Collision frequency

Main article: Collision theory

Collision frequency describes the rate of collisions between two atomic or molecular species in a given volume, per unit time. In an ideal gas, assuming that the species behave like hard spheres, the collision frequency between entities of species A and species B is:^[1]

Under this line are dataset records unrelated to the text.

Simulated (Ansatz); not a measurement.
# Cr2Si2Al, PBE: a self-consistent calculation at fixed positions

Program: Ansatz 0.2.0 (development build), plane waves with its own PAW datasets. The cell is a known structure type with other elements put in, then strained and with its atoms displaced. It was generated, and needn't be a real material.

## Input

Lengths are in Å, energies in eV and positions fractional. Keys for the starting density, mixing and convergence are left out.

${\displaystyle Z=N_{\text{A}}N_{\text{B}}\sigma _{\text{AB}}{\sqrt {\frac {8k_{\text{B}}T}{\pi \mu _{\text{AB}}}}},}$

which has units of [volume][time]⁻¹.

Here,

• ${\displaystyle N_{\text{A}}}$ is the number of A molecules in the gas,
• ${\displaystyle N_{\text{B}}}$ is the number of B molecules in the gas,
• ${\displaystyle \sigma _{\text{AB}}}$ is the collision cross section, the "effective area" seen by two colliding molecules, simplified to ${\displaystyle \sigma _{\text{AB}}=\pi (r_{\text{A}}+r_{\text{B}})^{2}}$, where ${\displaystyle r_{\text{A}}}$ the radius of A and ${\displaystyle r_{\text{B}}}$ the radius of B.
• ${\displaystyle k_{\text{B}}}$ is the Boltzmann constant,
• ${\displaystyle T}$ is the temperature,
• ${\displaystyle \mu _{\text{AB}}}$ is the reduced mass of the reactants A and B, ${\displaystyle \mu _{\text{AB}}={\frac {{m_{\text{A}}}{m_{\text{B}}}}{{m_{\text{A}}}+{m_{\text{B}}}}}}$

Collision in diluted solution

In the case of equal-size particles at a concentration ${\displaystyle n}$ in a solution of viscosity ${\displaystyle \eta }$ , an expression for collision frequency ${\displaystyle Z=V\nu }$ where ${\displaystyle V}$ is the volume in question, and ${\displaystyle \nu }$ is the number of collisions per second, can be written as:^[2]

${\displaystyle \nu ={\frac {8k_{\text{B}}T}{3\eta }}n,}$

Where:

• ${\displaystyle k_{B}}$ is the Boltzmann constant
• ${\displaystyle T}$ is the absolute temperature (unit K)
• ${\displaystyle \eta }$ is the viscosity of the solution (pascal seconds)
• ${\displaystyle n}$ is the concentration of particles per cm³

Here the frequency is independent of particle size, a result noted as counter-intuitive. For particles of different size, more elaborate expressions can be derived for estimating ${\displaystyle \nu }$.^[2]